You know, I use this space to insult a lot of people. What can I say? It’s what I’m good at. And as much as I enjoy making judgmental slams at strangers, I’m going to put that schtick on the back burner this week, because there’s someone who I think needs to be defended. As many of you may know, the fate of Terri Schiavo, a Florida woman in a persistent vegetative state since 1990 when oxygen flow to her brain was cut off by what doctors think might have been a potassium imbalance, has been tied up in litigation for seven years. While her husband, Michael Schiavo has petitioned for the removal of her feeding tube in accordance with what he says her wishes would have been, her parents protest that her condition could improve with time, and that removal of the tube would be murder.
Just last week, on the ruling of the Florida court, and with the support of the Supreme Court, her feeding tube was removed. Two days later, Congress passed a bill, which was later signed by President Bush declaring the case a Federal matter. And now more than ever, Michael Schiavo is receiving moral and political criticism for being a selfish murderer, adulterer, and all-around lowlife. People speculate that his desire to let his wife die stems from his desperation to have her out of the way so that he can move on and marry the “new” woman in his life, with whom he lives and has two children.
If you’re opposed to Michael Schiavo’s actions, that’s fine. I have no plans to go into the politics of the right-to-die vs. right-to-life issue because I have no interest in changing your opinions. But we ought to give credit where credit is due, and Michael Schiavo hasn’t gotten his fair share.
If Michael Schiavo wanted to be through with his wife, he could divorce Terri and thus grant guardianship to her parents. We aren’t living in hopelessly illogical times; it’s not as if he’s bound to her for life because she’s unable to agree to a divorce. This is hardly a unique situation, and procedures have been designed for these types of circumstances.
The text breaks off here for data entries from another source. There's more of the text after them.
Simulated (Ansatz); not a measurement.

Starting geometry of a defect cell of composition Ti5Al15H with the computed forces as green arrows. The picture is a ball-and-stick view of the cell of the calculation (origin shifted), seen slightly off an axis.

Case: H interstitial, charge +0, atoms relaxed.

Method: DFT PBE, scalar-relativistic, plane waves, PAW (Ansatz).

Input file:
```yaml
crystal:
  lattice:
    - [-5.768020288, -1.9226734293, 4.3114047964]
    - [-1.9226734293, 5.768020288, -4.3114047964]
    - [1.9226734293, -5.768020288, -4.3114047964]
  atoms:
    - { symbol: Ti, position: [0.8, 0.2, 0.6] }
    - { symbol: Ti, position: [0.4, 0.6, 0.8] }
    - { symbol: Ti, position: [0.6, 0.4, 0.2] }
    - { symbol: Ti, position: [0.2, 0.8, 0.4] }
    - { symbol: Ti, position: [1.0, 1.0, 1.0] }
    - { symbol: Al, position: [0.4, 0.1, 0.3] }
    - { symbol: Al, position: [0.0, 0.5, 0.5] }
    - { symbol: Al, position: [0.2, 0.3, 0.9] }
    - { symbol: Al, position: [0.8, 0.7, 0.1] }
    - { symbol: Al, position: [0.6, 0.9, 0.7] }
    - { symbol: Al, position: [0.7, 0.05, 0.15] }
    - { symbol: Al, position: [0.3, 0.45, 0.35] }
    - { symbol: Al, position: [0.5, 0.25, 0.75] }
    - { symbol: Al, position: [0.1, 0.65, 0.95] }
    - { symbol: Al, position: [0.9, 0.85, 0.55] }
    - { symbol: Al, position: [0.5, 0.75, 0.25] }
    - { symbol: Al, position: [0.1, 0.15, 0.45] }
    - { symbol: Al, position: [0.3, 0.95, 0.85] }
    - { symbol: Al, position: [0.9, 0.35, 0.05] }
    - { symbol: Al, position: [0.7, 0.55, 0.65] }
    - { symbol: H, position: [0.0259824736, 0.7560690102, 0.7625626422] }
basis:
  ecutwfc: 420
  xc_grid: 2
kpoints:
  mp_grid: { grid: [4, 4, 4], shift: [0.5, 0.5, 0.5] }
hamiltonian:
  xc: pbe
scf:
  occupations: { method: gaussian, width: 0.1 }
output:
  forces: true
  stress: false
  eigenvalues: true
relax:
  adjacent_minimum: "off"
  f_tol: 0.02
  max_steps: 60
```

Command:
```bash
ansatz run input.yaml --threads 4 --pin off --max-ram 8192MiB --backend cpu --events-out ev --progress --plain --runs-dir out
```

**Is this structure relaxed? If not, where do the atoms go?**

Michael Schiavo has both ample opportunity and encouragement to sever his ties with his wife. Not only have Terri’s parents motioned to divorce their daughter from Michael, but he has received money offers, one for $1 million from a California businessman, another for $10 million from a Boca Raton attorney, to walk away and let her parents have the authority over their daughter’s life that they’ve been fighting to achieve for years.
So why would he stay with her? He knows she isn’t going to get better, and he’s built a new life with another woman. Why would anyone want to stay legally-bound to such a situation when all they want is to be rid of it? Doesn’t make much sense, does it?
Unless you’re willing to consider the possibility that Michael Schiavo truly is acting in his wife’s best interest. I’m more than willing to admit that moving in with another woman and publicly fathering children with her probably wasn’t the wisest move for his reputation, but it does present an interesting point.
This man has a whole other family. If his only concern about Terri was to be rid of her, then he could be. But he’s making it impossible to marry the woman he wants to be with because it’s more important to him to fulfill his wife’s request. If he agrees to a divorce, he loses all authority over what happens to her. So he’s inconveniencing himself and passing up a chance at more money than he could ever dream of for the chance to see to it that his wife dies with dignity after fifteen years without higher brain function. This doesn’t seem like someone too concerned with making his own life easier.
Disagreeing with Michael Schiavo is a matter of personal belief, but calling him selfish is what makes me return to my old self, and call you a dumbass.